Anything negative to say about this fear pit? Well, I did find some of the scene transitions to be a tad abrupt, but that’s minor. The overall spooky score also took the “tacky” highway during some of its lighter moments (what was that techno all about when they took the picture?) and the film also sported a few inconsistencies (i.e. I’m pretty sure that anyone getting an eye operation, taking into account that they haven’t seen anything in their entire lives, would have their bandages removed for the first time in an overly lit room). Come on! That’s just rude! The girl hasn’t seen light since she was 2 years old! Shut the freakin' lights, Doc. In the same vein, why didn’t that camera flash hurt her eyes? I let it go though and so should you.
Lastly, I had trouble buying the fact that Lawrence Chou (Dr. Wah) as a psychotherapist. I don’t know how old the guy is in real life, but he often looked like he’d be more comfortable delivering my paper on a skateboard then being behind a desk. That’s not to say that the man beneath the role is a bad actor (at all!), he just looked too young and that affected his credibility factor early on...until I got used to him. No biggie; just thought I’d mention it…cause I’m that guy!

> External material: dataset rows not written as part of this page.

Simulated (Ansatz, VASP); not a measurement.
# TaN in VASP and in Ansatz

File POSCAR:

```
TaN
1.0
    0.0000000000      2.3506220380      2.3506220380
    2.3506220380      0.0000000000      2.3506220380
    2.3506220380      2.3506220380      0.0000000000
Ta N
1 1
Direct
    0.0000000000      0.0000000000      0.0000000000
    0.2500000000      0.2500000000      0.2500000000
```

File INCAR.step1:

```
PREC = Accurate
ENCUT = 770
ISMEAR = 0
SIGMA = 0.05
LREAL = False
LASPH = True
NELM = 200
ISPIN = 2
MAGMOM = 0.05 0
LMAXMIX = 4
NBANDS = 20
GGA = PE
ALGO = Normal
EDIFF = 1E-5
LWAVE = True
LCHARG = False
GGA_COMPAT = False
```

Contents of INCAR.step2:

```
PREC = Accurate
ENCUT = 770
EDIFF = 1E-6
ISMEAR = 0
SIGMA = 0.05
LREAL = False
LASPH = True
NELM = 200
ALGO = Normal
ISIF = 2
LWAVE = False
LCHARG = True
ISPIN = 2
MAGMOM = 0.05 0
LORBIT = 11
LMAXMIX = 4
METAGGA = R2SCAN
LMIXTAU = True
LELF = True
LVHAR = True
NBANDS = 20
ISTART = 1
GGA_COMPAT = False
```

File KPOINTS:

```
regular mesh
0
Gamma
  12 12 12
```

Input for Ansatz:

Overall though, "The Eye" was quite a rewarding watch. I still get the creeps watching horror movies now and then, but this flick did it to me on a whole other level. I don’t know what it was, maybe my hormones, lack of sleep, lack of alcohol or maybe it was just that good! I felt like a born-again horror virgin in terms of being frightened, it was great to get my fear cherry popped again. SEE THE EYE!
No gore here, but we get enough heart-stopping apparitions to make us forget about Ketchup.
Angelica Lee/Mun carried the role on her little shoulders like a vet. Not only that, but she also looked gorgeous on screen too. Lawrence Chou (Dr. Wah) looked too young for the part, in my opinion, but he still delivered a fine performance.
T & A
None here but looking at Lee’s beautiful face and big expressive eyes was enough for me. Ahhhh….I’m so sweet!
The Pangs Brothers’ background in editing was apparent here via their tightly presented dream sequences and scare scenes. Add to that, some potent slow motion, some wild shots, a knack at capturing momentum, effective synch of sounds/ images and know-how when it came to milking suspense and you get a grade A horror fix.
Oxide Pang's soundtrack was "on the ball" most of the time. When it went aggressive during the “ghost” scenes, it provided those bits with so much more impact. Too bad they went the cheesy way for the softer moments, but that’s just my North American ass talking...maybe in Asia, that shtick is regarded as way kool…who knows? I sure don’t.
"The Eye" rocked! Sure, the elements and the conventions found here have been done before in other genre efforts, but they’ve never ruined me in a positive way like this bad girl did. The execution was beyond outstanding here, making this exercise an intense, scary and compelling experience to sit through. View this one in the dark and expect to have a hard time counting dead sheep afterwards. I can’t wait to see what the Pang Brothers whip up next! Whatever it is, I’m soooo there! Bring on more of that spicy horror Chili guys! My grandpa would be proud!
Malaysian born actress Angelica Lee's real name is Lee Sin-Jie. She’s also a successful pop singer in the Hong Kong and Taiwan.
The Pang brothers are not newcomers to Hong Kong cinema. They've done a lot of editing works (e.g. The Storm riders) before. In the late 1990s, they moved to Thailand. They directed their first film there and it became a big success. Filmmaker Peter Chan then invited them back to Hong Kong to direct this film. Their editing backgrounds have allowed them to maximize the flexibility and capacity of the narrative.
Tom Cruise’s production company has acquired the rights to "The Eye" so expect an American remake. Whatever man…WHATEVER!
The Eye is set to launch in limited release in the States on June 13, 2003.